Then the Jayhawks kicked off and not until the Huskers had scored the winning points did they get hold of the ball.
Fred Metheny caught Evans’ boot on his 10, reversed to Zikmund and Zik loped 21 yards up the sidelines to his 31 before tacklers closed in and spilled him. This time it took a dozen plays to cover the 69 intervening yards. The same threesome did the lugging. The most impressive bit was Long’s 25-yard gallop on a double reverse which netted a first down on the Kansas 34.
An offside penalty delayed the profit-taking by setting the scrimmage line back from the nine to the 14, but on the very next play Zikmund made back the loss and three more yards to boot. Long followed with a smash inside left tackle that proved enough.
Schleich kicked the fourteenth point and then kicked off out of bounds.
Then Master Evans was loose again. With time ticking fast away he pitched the battle line forward from his 30, whence an offside had placed it, 65 yards to the Nebraska five. There, on a first-down play, Baker fumbled and the whole Husker line dived for the ball. Joe Byler got to it first, and after Metheny tried three sneaks the game was over.
Once again Evans was a hero in defeat. He threw 19 times. Twelve times mates whom he intended made the catches. Only once did a Nebraskan intercept. Evans’ work netted about 206 yards for Kansas. Everything the Huskers did netted them about 204.

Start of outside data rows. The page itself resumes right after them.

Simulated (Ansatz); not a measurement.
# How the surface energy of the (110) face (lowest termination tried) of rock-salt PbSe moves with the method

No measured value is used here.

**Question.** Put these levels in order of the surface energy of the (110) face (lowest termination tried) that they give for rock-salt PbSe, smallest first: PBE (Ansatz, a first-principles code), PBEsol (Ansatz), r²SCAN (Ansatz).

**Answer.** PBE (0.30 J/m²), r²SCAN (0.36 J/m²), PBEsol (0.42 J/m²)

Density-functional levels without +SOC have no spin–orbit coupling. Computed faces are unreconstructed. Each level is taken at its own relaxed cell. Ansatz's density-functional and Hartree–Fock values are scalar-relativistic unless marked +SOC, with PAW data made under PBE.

The Huskers set their defenses to stop this thrust from the air, and the score says they were successful enough. But their five-man line enabled Baker to run and Ed Linquist to plunge in a manner that was hardly anticipated by the Husker war council.
Because their running attack did pretty well against their pass-wary rivals, the Jayhawks perpetrated all the threatening during the first three periods. Once, just after the first change of goals they progressed 57 yards to the Husker 14, where Baker missed Evans’ fourth-down pass.
Until they began their first touchdown drive, the Huskers were pretty dull and sluggish when they had the ball. This was partly due to the fine line play of Jayhawk Ends Otto Schnellbacher and Paul Hardman and Tackles Don Johnson and Warren Hodges. Only Eisenhart could push the yards behind him. The K.U. guards just weren’t up to the lads beside them and Eisenhart was running his best of the autumn.
But on the rare occasions during the first 40 minutes when the Huskers were confronted by mild opportunity, they forgot about Eisenhart’s successful midfield battering and resorted to passes that failed.
Not until Prof. Presnell shooed in Long and the ailing Zikmund was there generalship of the sort that capitalized on strength.
Nebraska is 91-23 all-time against Kansas.